Nice. If you got the sketches for all the dogs, they would look like a
set, with a consistency usually missing from informal snapshots, but
without the artificial flavor of posed portraits.
(Re that photo: what the *hell* is that around the dog's neck? Looks
like a collar made out of pingpong balls.)
Lee
Hi Chris.
I recently revived my moribund pet portrait business and I slapped together
a website to promote it http://home.twcny.rr.com/cjungart/ . I don't have
any comparisons of photos to portraits but there are two images of Pablo,
one photo portrait (dignified & serious - his public persona), one
watercolor portrait (sweetly goofy - his at home with the family
personality). Which Pablo do you like best? :-)
Chris and her happy smoothies,
Zeffie & Pablo
That's called living in the moment. You admire your dogs for their ability to
do it, so shouldn't feel guilty for your own. I'm sorry to hear that you have
decided not to have any more of your own. I love working with the shelter dogs,
but really get something additional and special from my own with whom I have a
special relationship.
Weeeell, I be one of those them there "fine arts" artists myself. I have
two sides - as an illustrator I strive to be as accurate as possible and I
try very hard to really get the dog (or horse or cat)'s personality just
right. The resulting image tends to be very quiet, intimate, and calm.

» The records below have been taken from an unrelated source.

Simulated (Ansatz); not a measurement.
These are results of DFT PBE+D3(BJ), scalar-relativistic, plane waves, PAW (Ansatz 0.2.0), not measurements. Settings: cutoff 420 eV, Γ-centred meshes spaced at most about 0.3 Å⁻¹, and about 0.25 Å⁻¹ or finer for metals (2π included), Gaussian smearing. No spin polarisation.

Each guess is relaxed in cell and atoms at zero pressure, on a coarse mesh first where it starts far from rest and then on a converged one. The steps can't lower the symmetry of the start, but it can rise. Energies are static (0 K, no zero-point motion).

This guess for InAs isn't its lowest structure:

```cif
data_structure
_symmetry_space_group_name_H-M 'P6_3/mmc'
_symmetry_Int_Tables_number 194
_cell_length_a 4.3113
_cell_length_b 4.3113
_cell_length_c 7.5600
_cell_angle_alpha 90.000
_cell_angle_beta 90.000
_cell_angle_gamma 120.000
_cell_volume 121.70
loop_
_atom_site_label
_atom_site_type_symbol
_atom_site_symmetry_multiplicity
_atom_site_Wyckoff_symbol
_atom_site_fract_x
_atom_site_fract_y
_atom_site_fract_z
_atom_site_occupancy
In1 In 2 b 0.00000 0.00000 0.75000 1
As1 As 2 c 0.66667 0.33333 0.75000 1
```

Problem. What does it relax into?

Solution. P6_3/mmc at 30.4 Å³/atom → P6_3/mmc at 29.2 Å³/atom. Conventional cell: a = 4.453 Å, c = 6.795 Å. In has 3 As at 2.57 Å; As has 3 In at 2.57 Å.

As an artist - doing work to please myself, my work is more loose and
crazy. I plan someday (ha!) to put up additional web pages of my big
paintings and sculptures. I have one big painting (40 x 40 inches) of Dino,
Zeffie & Pablo frolicking in the forest. While I play loose with the laws of
physics (Pablo is somersaulting in a way that I don't could ever happen
unless I shot him from a cannon) he's still clearly Pablo with that happy
look in his eyes. Currently I'm working on a half completed 30 x 40 inch
painting of a cat stalking birds in a garden. It's twilight, there is a
crescent moon rising, moths are fluttering around the flowers but the moth
has eyes in his wings and the flowers have eyes in the center. My
illustrator part comes out in that I render all this fairly realistic but
there is a lot of movement and craziness that you don't find in my
illustration work.
> Much as I like Pablo's portraits, I'm struck by that 'Most Versatile
> Collie' one. This project is making me guilty and sad when I realize
> how prominent my present dogs are in my mind compared with the equally
> loved ones in the past.
As Tricia said, you live in the moment just like dogs do. My first smoothie,
Silka died in 1990 and it's hard for me to remember much about her. But
that's OK - I do remember that I adored her and she was much loved during
her short life (she died at age 1.5 of a congenital heart defect). From each
dog I become a better owner and personally I plan to have many more dogs
before my demise. There is an intimacy that you get with your own dogs that
you can't get from fostering. It's a pity to deny yourself such closeness.
Pablo wants breakfast! Gotta go.
Chris and her hungry smoothies,
Zeffie and Pablo: "WOOF!"
I find watercolours to be super.
Oils as well.
I want the artist tomeet me and my pups, as then they get to see what they look
like right in their eyes.
I do not like the drawings that are from photos.